Gosford Park (2001): Altman’s Last Good Film?

Contents and style converge smoothly and brilliantly in Robert Altman’s Gosford Park, a luxuriant period drama that applies the Agatha Christie murder mystery format to a rigorous analysis of British society in the early 1930s. This terrifically accomplished film, easily Altman’s best work in a decade (since The Player and Short Cuts), is a large ensemble piece that flaunts all the who’s who in British and American cinemas.

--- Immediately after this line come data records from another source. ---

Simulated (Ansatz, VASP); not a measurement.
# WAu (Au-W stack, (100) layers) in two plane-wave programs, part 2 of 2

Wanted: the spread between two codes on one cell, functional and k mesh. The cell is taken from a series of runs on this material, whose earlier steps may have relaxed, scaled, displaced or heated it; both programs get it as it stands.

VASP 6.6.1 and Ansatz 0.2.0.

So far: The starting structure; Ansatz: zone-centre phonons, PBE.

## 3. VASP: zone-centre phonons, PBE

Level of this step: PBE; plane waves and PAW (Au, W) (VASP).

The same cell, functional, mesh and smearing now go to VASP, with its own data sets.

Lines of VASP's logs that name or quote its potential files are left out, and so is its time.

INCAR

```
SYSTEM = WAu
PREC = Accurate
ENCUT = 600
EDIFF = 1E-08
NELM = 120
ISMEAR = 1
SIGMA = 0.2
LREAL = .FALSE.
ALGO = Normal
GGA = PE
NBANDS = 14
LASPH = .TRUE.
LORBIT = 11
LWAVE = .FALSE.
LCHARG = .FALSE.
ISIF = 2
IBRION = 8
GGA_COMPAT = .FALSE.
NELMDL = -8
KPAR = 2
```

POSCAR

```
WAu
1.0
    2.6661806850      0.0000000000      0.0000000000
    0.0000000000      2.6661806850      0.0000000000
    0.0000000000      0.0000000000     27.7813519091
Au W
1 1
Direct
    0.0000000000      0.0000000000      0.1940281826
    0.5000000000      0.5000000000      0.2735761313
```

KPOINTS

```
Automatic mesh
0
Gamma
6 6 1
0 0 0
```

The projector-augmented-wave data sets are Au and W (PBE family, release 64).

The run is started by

A stellar cast of 48 players, among them Maggie Smith, Helen Mirren, and Emily Watson (who give the film’s most outstanding turns), parade on screen in what can be described as Altman’s Upstairs, Downstairs (the popular British TV series), a sharply satirical anatomy of Britain’s social class system at a crucial time of change. Primary target audience for this elegantly classy entertainment is the arthouse crowd, though strong critical support may broaden the film’s appeal and attract a larger constituency of intelligent viewers. Gosford Park received its world premiere on November 7, as opener of the London Film Festival, and USA plans to release the film stateside on December 26 to qualify for Academy Awards consideration.

Though Altman is a quintessentially American director working on a quintessentially British material, he has made a movie that very much belongs to his general oeuvre in both thematic and stylistic concerns. The maverick, ever-inventive auteur has established a name for making quirky, multi-layered films, which cast an astute, irreverent eye on American society. Over the past four decades, the ever-inventive Altman has made a career out of revisiting and reinventing classic genres, such as the war movie, M.A.S.H., an iconoclastic, furiously chaotic anti-war comedy; crime and detective yarns, The Long Goodbye; Westerns, the stylized and elegiac McCabe and Mrs. Miller; and even musicals, Nashville, a dazzling mosaic of the country music capital, composed of intricate interweaving of 24 archetypal characters.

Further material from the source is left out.